A random mental walk.

Saturday, October 05, 2013

Transformation Forever!

I spotted this in CIO magazine:

"You can't operate under a banner of transformation forever.  You've got to declare victory." - Louie Ehrlich CIO of Chevron and president of Chevron Information Technology (http://www.cio.com/article/704095/Chevron_s_CIO_Talks_Transformation_and_Why_IT_Leaders_Should_Smile)

It echoes Louis Armstrong, who when asked where he thought jazz was going, replied, "If I knew, I'd be there already!"

Which leads me to chat on about learning to program computers.  The connection being knowing where you're going.

People new to programming start with simple problems.  While this makes sense from a pedagogical perspective, it also hides the necessity of analysis.  Many beginners with an aptitude for programming "grok" the problem - the solution seems obvious without a need for analysis.  (The Car Talk guys would say that the solution was "not encumbered by the thought process.")

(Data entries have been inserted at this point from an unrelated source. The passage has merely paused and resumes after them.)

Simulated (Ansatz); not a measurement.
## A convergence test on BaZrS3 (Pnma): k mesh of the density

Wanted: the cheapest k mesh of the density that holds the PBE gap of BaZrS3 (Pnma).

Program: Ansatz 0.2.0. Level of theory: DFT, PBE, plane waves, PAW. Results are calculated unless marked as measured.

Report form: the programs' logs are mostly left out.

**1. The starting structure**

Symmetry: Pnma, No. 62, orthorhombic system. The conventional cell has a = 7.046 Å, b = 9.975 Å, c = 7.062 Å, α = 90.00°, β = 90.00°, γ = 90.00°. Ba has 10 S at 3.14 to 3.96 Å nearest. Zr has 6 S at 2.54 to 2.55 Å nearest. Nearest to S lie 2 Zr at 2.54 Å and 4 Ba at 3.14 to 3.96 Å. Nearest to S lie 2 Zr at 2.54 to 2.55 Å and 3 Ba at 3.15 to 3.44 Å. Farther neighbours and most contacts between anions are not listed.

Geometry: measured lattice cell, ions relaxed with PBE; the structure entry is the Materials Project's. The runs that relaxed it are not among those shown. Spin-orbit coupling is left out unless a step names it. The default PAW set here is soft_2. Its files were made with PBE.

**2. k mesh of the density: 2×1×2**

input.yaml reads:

The ability to solve the introductory problems intuitively can lull a beginner (take this as a true confession) into thinking he's a "computer genius", surely an archaic term now.  As problems become progressively harder the need for planning become more obvious as those who charge ahead find that their code requires reworking and more reworking.  (From my casual observation the few female computer programming students I've seen plan more than the male students.  The result is that it will take the female students longer to code the early programs because the guys just whale away at the code until it works.  The problems at the end of a first semester course usually require the type of analysis and planning the female students seem to use from the start.)